Eh, I'm not too wild about the execution (shooting up a church) but the idea is definitely lol worthy.
I like Morrison's better (more so the B&R section than R.I.P), but King's is still better than Snyder's. Though Paul Dini is still #1 modern Joker writer for me
That wasn't Bruce's body in the present. It was a failed clone created in Simyan and Mokarri's lab that Darkseid used as a decoy so they wouldn't think to look for Bruce in the past.
Granted, this was in Morrison's Batman run, I don't know if it actually is touched on in Final Crisis. Which doesn't help it as a self contained work.
Last edited by SiegePerilous02; 01-11-2021 at 01:47 PM.
I'd say loads of books got hype in 90s - image, valiant, x-men relaunch, spiderman relaunch - these were books with big build ups in the press and in mainstream media.
but i'd say there are two sorts of hype - company hype that may or may not have delievered - and reader hype - books that became lauded over time because of word of mouth.
I almost responded to your first post, and I'm glad now I did not. Since I very much took it to mean, "people don't understand why this story is important and that is why they don't like it. If they understood more about why it was important, they would like it." So I'm glad I didn't respond now.

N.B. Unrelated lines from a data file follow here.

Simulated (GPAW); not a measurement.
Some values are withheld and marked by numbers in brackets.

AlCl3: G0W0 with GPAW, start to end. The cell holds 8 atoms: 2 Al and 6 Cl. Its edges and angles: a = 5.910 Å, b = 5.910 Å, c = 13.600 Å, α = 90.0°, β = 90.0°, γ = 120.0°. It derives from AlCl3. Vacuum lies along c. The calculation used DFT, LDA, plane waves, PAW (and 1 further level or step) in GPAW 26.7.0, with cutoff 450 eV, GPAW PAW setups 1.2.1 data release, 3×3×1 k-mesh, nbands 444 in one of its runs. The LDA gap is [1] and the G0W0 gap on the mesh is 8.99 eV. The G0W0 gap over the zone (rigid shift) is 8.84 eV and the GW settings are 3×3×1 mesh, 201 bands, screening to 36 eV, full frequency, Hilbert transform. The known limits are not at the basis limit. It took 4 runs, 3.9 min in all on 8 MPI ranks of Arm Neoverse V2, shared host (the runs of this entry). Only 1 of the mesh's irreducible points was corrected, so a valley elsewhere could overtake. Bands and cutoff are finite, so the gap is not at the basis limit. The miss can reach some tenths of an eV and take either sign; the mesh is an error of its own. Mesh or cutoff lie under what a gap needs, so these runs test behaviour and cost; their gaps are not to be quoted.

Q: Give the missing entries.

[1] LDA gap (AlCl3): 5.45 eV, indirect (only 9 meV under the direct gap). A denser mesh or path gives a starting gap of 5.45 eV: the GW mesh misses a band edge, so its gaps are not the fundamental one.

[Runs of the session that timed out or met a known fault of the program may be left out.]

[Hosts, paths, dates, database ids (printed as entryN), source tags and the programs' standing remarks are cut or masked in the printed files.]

I think restorative nostalgia is the number one issue with comic book fans.
A fine distinction between two types of Nostalgia:
Reflective Nostalgia allows us to savor our memories but accepts that they are in the past
Restorative Nostalgia pushes back against the here and now, keeping us stuck trying to relive our glory days.
I still don't think that the hype was strong in those days and permeated beyond the comic book readership and the speculator market. One big exception was the "Death of Superman." The hype for that comic book was real--everyone bought that comic (making it worthless). Different members of my family ran out to buy it for me, believing it was really valuable (I think I have seven copies of that one comic--they're all in a box somewhere).
Others that would be hyped are the Death of Robin story and Superman gets a new costume story. Also when Superman gave up his American citizenship (in really a nothing story), a lot of people got up in arms about that and probably ran out to buy it just so they could burn it in the public square.
Restorative Nostalgia pushes back against the here and now, keeping us stuck trying to relive our glory days.
A huge group of old dogs stuck in the 70s exists on this forum to the detriment of quality new modern books... its shocking
TBH, I'd say most of "classic Joker" stories like Joker and TKJ I've never considered all that good because focusing in on him as a main character just highlight what an uncharismatic and shallow bore I find him.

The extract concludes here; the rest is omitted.